Thursday, December 12, 2013
By Susan McMillan firstname.lastname@example.org
(Continued from page 1)
By comparison, 30.2 percent of Maine schools hit federal targets in 2010-11 testing.
Commissioner Don Mordecai, another member of the subcommittee reviewing the virtual schools, did not vote to defer consideration of the applications because he was absent from the earlier meeting. On Friday, he said he would prefer to reject them outright.
"There's plenty of reason to reject them both," he said. "If we did that and told them why, they would have the opportunity to go back and address those issues properly."
Peter Mills, secretary of the board that applied to open Maine Virtual Academy and also executive director of the Maine Turnpike Authority, said commissioners need to explain their concerns fully before the applicants can fix anything.
K12 sent the nonprofit organization, Maine Learning Innovations, a draft contract that Mills said is probably similar to one used in other states. Mills has identified several points of the contract that he plans to discuss with fellow board members and with K12, and he intends to hold them accountable.
"We have absolute power," said Mills. "They could say, 'Those conditions aren't acceptable to us, we're not coming,' and we'd say, 'Fine.' "
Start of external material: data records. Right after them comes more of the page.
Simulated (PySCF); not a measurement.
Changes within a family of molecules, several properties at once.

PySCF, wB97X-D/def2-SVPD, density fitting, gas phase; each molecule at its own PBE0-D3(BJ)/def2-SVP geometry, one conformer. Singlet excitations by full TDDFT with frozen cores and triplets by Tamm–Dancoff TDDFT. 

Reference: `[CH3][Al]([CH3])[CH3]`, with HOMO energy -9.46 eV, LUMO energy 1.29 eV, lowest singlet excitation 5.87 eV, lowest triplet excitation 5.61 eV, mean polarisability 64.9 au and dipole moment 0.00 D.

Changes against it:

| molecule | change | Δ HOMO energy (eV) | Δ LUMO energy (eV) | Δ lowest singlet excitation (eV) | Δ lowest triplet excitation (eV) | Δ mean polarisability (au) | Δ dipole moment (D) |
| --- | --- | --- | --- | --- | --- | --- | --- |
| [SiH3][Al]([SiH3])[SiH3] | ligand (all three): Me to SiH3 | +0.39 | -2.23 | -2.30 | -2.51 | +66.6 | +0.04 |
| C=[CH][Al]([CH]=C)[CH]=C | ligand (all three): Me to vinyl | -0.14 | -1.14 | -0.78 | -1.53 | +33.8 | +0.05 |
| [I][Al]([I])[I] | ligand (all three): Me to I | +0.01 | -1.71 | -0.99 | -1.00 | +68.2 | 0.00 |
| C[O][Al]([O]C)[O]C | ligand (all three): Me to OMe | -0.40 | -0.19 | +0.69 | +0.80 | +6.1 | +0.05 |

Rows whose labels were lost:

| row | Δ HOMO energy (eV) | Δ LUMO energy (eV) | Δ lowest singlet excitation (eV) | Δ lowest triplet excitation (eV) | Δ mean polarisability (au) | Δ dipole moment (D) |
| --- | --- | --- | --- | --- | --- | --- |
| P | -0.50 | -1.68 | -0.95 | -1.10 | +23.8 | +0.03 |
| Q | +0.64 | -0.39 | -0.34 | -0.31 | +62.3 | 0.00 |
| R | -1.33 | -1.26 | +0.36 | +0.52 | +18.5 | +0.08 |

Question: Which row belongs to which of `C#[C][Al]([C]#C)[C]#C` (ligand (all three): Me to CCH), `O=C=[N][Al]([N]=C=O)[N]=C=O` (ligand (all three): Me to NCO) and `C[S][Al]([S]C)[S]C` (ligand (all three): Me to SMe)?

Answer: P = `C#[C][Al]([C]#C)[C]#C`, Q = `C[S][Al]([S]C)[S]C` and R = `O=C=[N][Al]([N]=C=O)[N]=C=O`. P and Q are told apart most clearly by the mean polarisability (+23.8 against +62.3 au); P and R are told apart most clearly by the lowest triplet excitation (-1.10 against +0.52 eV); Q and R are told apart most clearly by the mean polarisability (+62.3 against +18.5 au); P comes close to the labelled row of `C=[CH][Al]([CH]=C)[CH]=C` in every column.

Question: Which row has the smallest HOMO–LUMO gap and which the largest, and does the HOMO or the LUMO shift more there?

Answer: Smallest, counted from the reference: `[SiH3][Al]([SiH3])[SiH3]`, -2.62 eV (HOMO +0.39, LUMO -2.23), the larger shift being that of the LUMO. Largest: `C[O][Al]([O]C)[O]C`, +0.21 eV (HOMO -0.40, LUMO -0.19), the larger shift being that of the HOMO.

Maine Connections Academy board President Ruth Summers did not respond to a call or an email seeking comment. Summers is the wife of Secretary of State Charles Summers and the former executive director of a scholarship organization for schools owned by Education Management Corp.
Commissioner Linda Doyle was absent on Friday, but all commissioners there approved sending LePage a letter explaining their decision.
The letter notes that commission members were not ratified until late December. They have been working since January, sometimes meeting twice a week. But because of statutory requirements for approving rules for the commission, they could not issue a request for proposals until May 1.
"As you know, we are hamstrung by lack of appropriations for administrative support, and the hard work has rested on the broad and willing shoulders of the seven commission members who have graciously and dutifully given up to 40 hours a week just on this work," states a draft of the letter to LePage.
Charter schools are public schools that are relieved of some of the regulations and restrictions on traditional public schools. Some charters schools may offer innovative or alternative educational programs or specialize in areas such as the arts or environmental studies.
Nine groups said they intend to apply for charters. The commission has received five applications, and members expect one or two more before the June 29 deadline.
On Friday morning, before the special meeting, the commission held a public hearing for the Maine Academy of Natural Sciences, which could convert from a magnet school to a charter school.
Commissioners also raised concerns about governance of the school, also known as MeANS. They want the MeANS board to have full control of the educational program and worry it will be too intertwined with Good Will-Hinckley, a sprawling campus off U.S. Route 201 in Fairfield. The organization's residential school for at-risk students closed in 2009. The much smaller science academy opened in September.
Good Will-Hinckley provides facilities and some funding for the academy, and four members of its board will serve on the MeANS board. The Good-Will Hinckley board also will appoint all nine members of the MeANS board.
Two more public hearings are scheduled for Monday, both in room 202 of the Cross Building behind the State House. Baxter Academy of Technology and Science, a proposed high school in Portland, is scheduled for 9 a.m., and Cornville Regional Charter School, which would serve kindergarten through eighth grade, is at 1 p.m.